I had a week once that had began pretty bad for me. I was getting overwhelmed by school work. I have made more friends, and it seemed like every night of the week I got
bailed on by a different friend. Pretty much all of my friends from back home are on missions, but the friends that I could talk to on the phone were not answering my calls or texts. I was super bummed out.

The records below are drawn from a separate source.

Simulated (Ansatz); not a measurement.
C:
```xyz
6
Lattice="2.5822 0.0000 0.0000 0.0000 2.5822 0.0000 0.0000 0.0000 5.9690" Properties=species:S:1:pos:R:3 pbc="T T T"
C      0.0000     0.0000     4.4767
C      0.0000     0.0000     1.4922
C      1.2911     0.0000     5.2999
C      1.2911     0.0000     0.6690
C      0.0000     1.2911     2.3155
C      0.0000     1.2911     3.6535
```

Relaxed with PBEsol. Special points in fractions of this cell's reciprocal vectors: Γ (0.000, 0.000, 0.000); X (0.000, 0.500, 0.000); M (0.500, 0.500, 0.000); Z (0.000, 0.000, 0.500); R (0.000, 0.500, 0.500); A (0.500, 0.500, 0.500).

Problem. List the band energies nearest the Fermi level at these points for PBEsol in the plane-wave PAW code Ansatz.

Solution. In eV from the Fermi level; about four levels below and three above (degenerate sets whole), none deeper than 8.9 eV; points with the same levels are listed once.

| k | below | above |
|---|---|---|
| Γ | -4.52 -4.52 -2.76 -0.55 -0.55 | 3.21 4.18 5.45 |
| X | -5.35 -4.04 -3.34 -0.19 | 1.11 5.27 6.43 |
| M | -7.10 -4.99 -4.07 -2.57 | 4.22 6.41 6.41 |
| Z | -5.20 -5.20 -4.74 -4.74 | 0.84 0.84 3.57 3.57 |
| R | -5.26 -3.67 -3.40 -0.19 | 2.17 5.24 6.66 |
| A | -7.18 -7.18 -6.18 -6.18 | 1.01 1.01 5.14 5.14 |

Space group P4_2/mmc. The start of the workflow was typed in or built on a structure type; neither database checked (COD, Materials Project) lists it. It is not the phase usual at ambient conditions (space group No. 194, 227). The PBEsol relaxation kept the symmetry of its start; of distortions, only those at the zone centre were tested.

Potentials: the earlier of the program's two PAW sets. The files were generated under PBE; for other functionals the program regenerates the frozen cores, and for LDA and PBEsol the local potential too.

My favorite class last semester Teachings and Doctrine of the Book of Mormon.We have two essays for the semester, and my last essay was due on
Saturday night. What I had to do was choose a chapter of the Book of Mormon and study it super in-depth. I read it a few times, looked up all the cross references, read the 1830 edition of it from the original Book of Mormon that wasn’t split into verse yet, look up definitions of words, and look at where my chapter was quoted in General Conference. I was dreading doing this assignment. It sounded boring and time consuming to me. I chose Mosiah 3 because King Benjamin is one of my favorite people from the Book of Mormon, and this particular chapter were words given to Benjamin by an angel. When I started doing the assignment, I was super reluctant and just wanted to get it over with. However, as I started reading and re-reading the verses I had a sense of peace come over me. The entire time I was working on this essay, I felt super peaceful and none of the sadness that I had felt previously felt relevant. Never before have I felt such a 180 turn in emotion and feeling while reading the scriptures and it was so cool.